Core Economics - Mandatory
Content 3
Pace 1
Real World Applicability 1
Workload 1
Difficulty 1
Exams 3
Cohort 2
Engagement 3
Professor: PhD Student
Bottom line: Micro, Macro in 5 weeks.
A five week course somehow still felt painfully slow. However economics is always interesting, and these exams were surprisingly challenging, they really spread the curve out.
Communications - Mandatory Continues Until Spring
Content 1
Pace 1
Real World Applicability 4
Workload 1
Difficulty 1
Exams Nil
Cohort 1
Engagement 3
Professor: Dan Struble, Bob M.
Bottom line: Public speaking, business writing, leadership.

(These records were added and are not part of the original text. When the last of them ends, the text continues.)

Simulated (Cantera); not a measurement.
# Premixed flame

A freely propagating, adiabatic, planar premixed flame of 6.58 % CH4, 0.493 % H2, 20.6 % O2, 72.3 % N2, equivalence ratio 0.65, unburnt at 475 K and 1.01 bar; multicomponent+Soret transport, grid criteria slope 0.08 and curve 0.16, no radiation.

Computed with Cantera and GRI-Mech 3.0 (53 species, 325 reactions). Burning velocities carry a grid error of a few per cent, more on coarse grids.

It seems fruitless but being video taped and critiqued on your presenting skills is an activity that can only happen in school.
Fall, 10 weeks, September to December
Investments - Mandatory
Content 3
Pace 2
Real World Applicability 3
Workload 3
Difficulty 3
Exams 3
Cohort 4
Engagement 3
Professor: Anzhela Knyazeva
Bottom line: It's Rochester so Investments means EMH.
This investments class does not extend beyond undergrad investments, but has some useful case based homework. Beware the Knyazeva sisters can get pretty tricky on their exams.
Institutional Finance - Mandatory
Content 4
Pace 3
Real World Applicability 5
Workload 4
Difficulty 3
Exams 3
Cohort 4
Engagement 5
Professor: Diana Knyazeva
Bottom line: Banking
I really enjoyed this class because it was the first departure from curriculum I had already received in my undergrad, and it cowed very closely to real world applications.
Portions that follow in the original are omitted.